The top programs usually do not accept transfer credits, although sometimes you can skip required core courses and choose electives instead. You will need to research this on a program-by-program basis. If you stay at your master's institution for the PhD, the courses usually will
transfer, and you can go directly to your dissertation work.
For you to understand why PhD programs often don't allow credits to transfer, you need to fully understand the process of earning the degree. The first two years (the ones you want to bypass, I assume) are filled with required and elective courses which ensure that everyone progressing toward the degree has the same core knowledge, more or less. You would work with different faculty members during that time so you can choose your advisor (and vice versa) and your dissertation topic. The first two years usually culminate in general/comprehensive exams, which test your knowledge in required areas and which evaluate a written proposal for your dissertation research. Depending on the program, these exams can be written, oral, or both.
Often, you can ask to be tested on a core knowledge area without having taken the course at that institution. Since some programs have a limit to the number of times a student can fail these exams and still remain in the program, you have to be confident you can pass (even if you don't) the first time around.

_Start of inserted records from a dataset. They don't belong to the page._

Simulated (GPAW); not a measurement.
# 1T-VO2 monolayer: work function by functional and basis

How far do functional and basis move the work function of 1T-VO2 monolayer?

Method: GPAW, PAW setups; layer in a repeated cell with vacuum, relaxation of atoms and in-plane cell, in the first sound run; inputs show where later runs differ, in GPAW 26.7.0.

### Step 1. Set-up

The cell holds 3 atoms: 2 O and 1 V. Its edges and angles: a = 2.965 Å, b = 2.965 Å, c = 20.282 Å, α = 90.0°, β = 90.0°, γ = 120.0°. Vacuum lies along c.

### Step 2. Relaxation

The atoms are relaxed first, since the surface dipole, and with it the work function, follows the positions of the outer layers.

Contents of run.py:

The length of time to a PhD varies, both individually and by program and field. It's entirely possible for a student in some fields to start at the beginning and earn a PhD in four years. If you can get some requirements waived so you take only one year of classes, then you might get your PhD in three years; however, you cannot count on it, even with a year's worth of transfer credits. You earn a PhD when you've completed significant research, expressed in a written dissertation, that is approved by both your advisor and the program. You don't decide when you are ready to defend; your advisor does.
I know this is probably more information than you needed or wanted.